I am downloading a lot of files from a website and want them to run parallel because they are heavy. Unfourtanetly I can't really share the website because to access the files I need a username and password which I can't share. The code below is my code, I know it can't really be run without the website and my username and password but I am 99% sure I am not allowed to share that information
import os
import requests
from multiprocessing import Process
dataset="dataset_name"
################################
def down_file(dspath, file, savepath, ret):
webfilename = dspath+file
file_base = os.path.basename(file)
file = join(savepath, file_base)
print('...Downloading',file_base)
req = requests.get(webfilename, cookies = ret.cookies, allow_redirects=True, stream=True)
filesize = int(req.headers['Content-length'])

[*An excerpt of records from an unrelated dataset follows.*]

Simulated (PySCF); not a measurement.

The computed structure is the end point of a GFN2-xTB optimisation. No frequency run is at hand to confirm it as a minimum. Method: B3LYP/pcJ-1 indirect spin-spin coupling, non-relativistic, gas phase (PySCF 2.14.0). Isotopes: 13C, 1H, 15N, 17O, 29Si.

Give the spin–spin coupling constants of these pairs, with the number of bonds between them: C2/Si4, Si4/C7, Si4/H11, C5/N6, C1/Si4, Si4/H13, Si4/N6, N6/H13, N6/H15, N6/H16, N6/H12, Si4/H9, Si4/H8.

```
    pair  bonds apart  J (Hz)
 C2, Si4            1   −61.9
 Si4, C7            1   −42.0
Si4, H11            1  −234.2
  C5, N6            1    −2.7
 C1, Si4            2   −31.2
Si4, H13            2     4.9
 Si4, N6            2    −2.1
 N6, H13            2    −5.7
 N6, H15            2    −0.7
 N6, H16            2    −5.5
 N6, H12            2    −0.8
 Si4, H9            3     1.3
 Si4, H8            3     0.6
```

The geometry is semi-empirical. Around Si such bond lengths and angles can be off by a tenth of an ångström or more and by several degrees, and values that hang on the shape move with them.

with open(file, 'wb') as outfile:
chunk_size=1048576
for chunk in req.iter_content(chunk_size=chunk_size):
outfile.write(chunk)
return None
################################
##Download files
def download_files(filelist, c_DateNow):
## Authenticate
url = 'url'
values = {'email' : 'email', 'passwd' : "password", 'action' : 'login'}
ret = requests.post(url, data=values)
## Path to files
dspath = 'datasetwebpath'
savepath = join(path_script, dataset, c_DateNow)
makedirs(savepath, exist_ok = True)
#"""
processes = [Process(target=down_file, args=(dspath, file, savepath, ret)) for file in filelist]
print(["dspath, %s, savepath, ret\n"%(file) for file in filelist])
# kick them off
for process in processes:
print("\n", process)
process.start()
# now wait for them to finish
for process in processes:
process.join()
#"""
####### This works and it's what i want to parallelize
"""
##Download files
for file in filelist:
down_file(dspath, file, savepath, ret)
#"""
################################
def main(c_DateNow, c_DateIni, c_DateFin):
## Other code
files=["list of web file addresses"]
print(" ...Files being downladed\n ", "\n ".join(files), "\n")
## Doanlad files
download_files(files, c_DateNow)
I want to download 25 files. When I run the code all the print lines that have been printed before in the code are being reprinted even though the Process
execution is not even near them. I am also getting the following error constantly
An attempt has been made to start a new process before the
current process has finished its bootstrapping phase.
This probably means that you are not using fork to start your
child processes and you have forgotten to use the proper idiom
in the main module:
I googled the error and don't know how to fix it. Does it have to do with there not being enough cores? Is there a way to stop the Process depending on how many cores I have available? Or is it something else entirely?
In a question here, I read that the Process
has to be within the __main__
function but this code is a module that gets imported in another code so when I run it I run it as
import this_code
import another1_code
import another2_code
#Step1
another1_code.main()
#Step2
c_DateNow, c_DateIni, c_DateFin = another2_code.main()
#Step3
this_code.main(c_DateNow, c_DateIni, c_DateFin)
#step4
## More code
So I need the process to be within a function and not in __main__
I appreciate any help or suggestions on how to correctly parallelize the above code in a way that allows me to use it as a module in another code.